You should probably look at how CONFIG_HIGHMEM and CONFIG_64BIT_PHYS_ADDR
support is implemented and add an option like CONFIG_36BIT_PHYS_ADDR (or
just use CONFIG_HIGHMEM for that) plus a few necessary bits to the mm code
so that ioremap() can make use of the additional bits. It doesn't seem
too difficult to develop, but you may want to work on a current snapshot
from the CVS.
--
+ Maciej W. Rozycki, Technical University of Gdansk, Poland +
+--------------------------------------------------------------+
+ e-mail: [email protected], PGP key available +
Followup to: <[email protected]>
By author: Padraig O Mathuna <[email protected]>
In newsgroup: linux.dev.kernel
>
> I'm developing some drivers for the AU1000 under
> Mountain Vista's 2.4.17 sherman release. The AU1000 is
> a MIPS based SOC with a 36 bit internal address bus
> and a 32 bit MIPS cpu. According to the documentation
> the MIPS' TLB is able to map 32 bit virtual addresses
> to 36 bit physical addresses, however I cannot figure
> out how to get Linux to set this up. I've looked at
> ioremap which only takes unsigned long (32bits) as an
> argument to assign a virtual address. Is there
> another way?
>
Oh no, the x86 madness is spreading!!!!
(It's depressing this happening on a MIPS system, which has been 64
bits since who-knows-when...)
*Vomit*
-hpa
--
<[email protected]> at work, <[email protected]> in private!
"Unix gives you enough rope to shoot yourself in the foot."
http://www.zytor.com/~hpa/puzzle.txt <[email protected]>
From: "H. Peter Anvin" <[email protected]>
Date: 15 Oct 2002 15:54:35 -0700
Oh no, the x86 madness is spreading!!!!
It's actually old madness, some sparc32 systems were 32+36 as well :-)

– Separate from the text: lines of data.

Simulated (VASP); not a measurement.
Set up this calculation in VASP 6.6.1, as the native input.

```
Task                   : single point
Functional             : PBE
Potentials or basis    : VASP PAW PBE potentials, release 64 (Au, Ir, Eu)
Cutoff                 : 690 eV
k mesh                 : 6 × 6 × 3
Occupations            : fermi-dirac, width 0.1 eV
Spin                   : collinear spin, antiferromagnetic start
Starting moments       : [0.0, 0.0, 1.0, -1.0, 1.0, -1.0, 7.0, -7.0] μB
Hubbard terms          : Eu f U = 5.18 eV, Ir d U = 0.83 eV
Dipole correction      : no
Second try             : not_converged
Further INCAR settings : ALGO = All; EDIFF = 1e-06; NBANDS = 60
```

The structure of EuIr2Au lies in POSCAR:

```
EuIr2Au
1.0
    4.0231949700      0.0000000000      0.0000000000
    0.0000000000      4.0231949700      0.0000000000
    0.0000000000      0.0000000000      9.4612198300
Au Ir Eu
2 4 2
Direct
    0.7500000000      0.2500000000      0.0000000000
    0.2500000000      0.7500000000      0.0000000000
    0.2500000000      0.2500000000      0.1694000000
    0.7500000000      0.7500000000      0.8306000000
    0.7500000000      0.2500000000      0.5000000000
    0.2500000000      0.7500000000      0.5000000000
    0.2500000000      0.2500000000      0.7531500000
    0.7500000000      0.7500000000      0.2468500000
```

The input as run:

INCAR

On Tue, Oct 15, 2002 at 03:54:35PM -0700, H. Peter Anvin wrote:
> Followup to: <[email protected]>
> By author: Padraig O Mathuna <[email protected]>
> In newsgroup: linux.dev.kernel
> >
> > I'm developing some drivers for the AU1000 under
> > Mountain Vista's 2.4.17 sherman release. The AU1000 is
> > a MIPS based SOC with a 36 bit internal address bus
> > and a 32 bit MIPS cpu. According to the documentation
> > the MIPS' TLB is able to map 32 bit virtual addresses
> > to 36 bit physical addresses, however I cannot figure
> > out how to get Linux to set this up. I've looked at
> > ioremap which only takes unsigned long (32bits) as an
> > argument to assign a virtual address. Is there
> > another way?
> >
>
> Oh no, the x86 madness is spreading!!!!
>
> (It's depressing this happening on a MIPS system, which has been 64
> bits since who-knows-when...)
>
> *Vomit*
>
> -hpa
Can't say exactly when but my MIPS RISC Architecture manual
for the R2000/R3000 shows it to be a _strictly_ 32 bit
architecture in 1988 and i distinctly remember the working
with the newest R400x in 1993 which was still 32bit. I
know MIPS went to 64bit sometime not too long after that
(mid 90's?) but by then Alpha and Sparc had beaten them to
the punch.
--
________________________________________________________________
J.W. Schultz Pegasystems Technologies
email address: [email protected]
Remember Cernan and Schmitt
From: jw schultz <[email protected]>
Date: Wed, 16 Oct 2002 00:23:45 -0700
i distinctly remember the working
with the newest R400x in 1993 which was still 32bit.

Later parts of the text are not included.